Certain of our return in the near future, we left Cascais on the next day with the bitter awareness that we didn’t see its true colors. Yet we made the most of our shortened visit. If you’re planning a trip to Lisbon, a day trip to Cascais (stay overnight if you can) is an excellent option. Find below what we experienced in this lovely town plus a list of things we wish we had a chance to do.
Day trip to Cascais: Cabo da Roca
We traveled to Cascais from Sintra, which are approximately 11 miles apart. The Uber ride would take about 30 minutes, but after a short chat with the driver, we added a stop at Cabo da Roca. Despite being a little bit out of the way (about 11 miles west from Sintra and 9 miles north from Cascais), it was so worth it.
Cabo da Roca (Cape Roca) is the westernmost edge of the European continent and up until the late 15th century the Portuguese believed that Cabo de Roca was the edge of the world. After a short stroll along the coastal trails we understood why. From above we had a stunning view of the dramatic landscape of 500-foot-high cliffs, unobstructed sights of the coastline, and the Atlantic Ocean. The scenery was breathtaking!
Note: You can visit Cabo da Roca by bus taking line n. 403 which travels between Cascais and Sintra via this site. The journey takes about 20 minutes.
Day trip to Cascais: what we experienced
Boca do Inferno cliffs
Boca do Inferno (Hell’s Mouth) is a chasm in the limestone cliff formation. It received this name due to the rough ocean waves that crash against the bluffs, forcing their way into a cave, and bursting forcefully from an opening above.
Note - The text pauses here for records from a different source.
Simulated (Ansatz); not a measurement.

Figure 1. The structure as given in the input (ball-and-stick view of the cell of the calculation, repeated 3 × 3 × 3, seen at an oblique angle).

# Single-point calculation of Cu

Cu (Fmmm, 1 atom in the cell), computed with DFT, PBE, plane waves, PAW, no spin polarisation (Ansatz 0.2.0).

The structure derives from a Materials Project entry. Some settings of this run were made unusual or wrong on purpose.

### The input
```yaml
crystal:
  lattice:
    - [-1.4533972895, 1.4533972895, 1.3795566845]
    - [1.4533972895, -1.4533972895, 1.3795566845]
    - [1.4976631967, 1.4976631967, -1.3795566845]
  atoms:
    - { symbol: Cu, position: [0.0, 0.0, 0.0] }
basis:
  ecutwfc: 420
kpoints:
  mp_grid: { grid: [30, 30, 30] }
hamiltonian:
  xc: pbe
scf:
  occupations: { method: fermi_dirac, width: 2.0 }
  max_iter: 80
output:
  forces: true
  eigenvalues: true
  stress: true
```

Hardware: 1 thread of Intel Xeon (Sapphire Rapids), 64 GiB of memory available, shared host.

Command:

Boca do Inferno is a 20-minute walk from the city’s historic center. Although it has a fascinating view from above, we walked along the pathway to reach the viewing platform. From below, we took an up-close look at how the forces of nature slowly carve and shape new forms.
The Santa Marta Lighthouse
From our hotel, we walked along the coast towards the historic center. Despite the crowd, heat, and heavy traffic, the views along the way were still worth it.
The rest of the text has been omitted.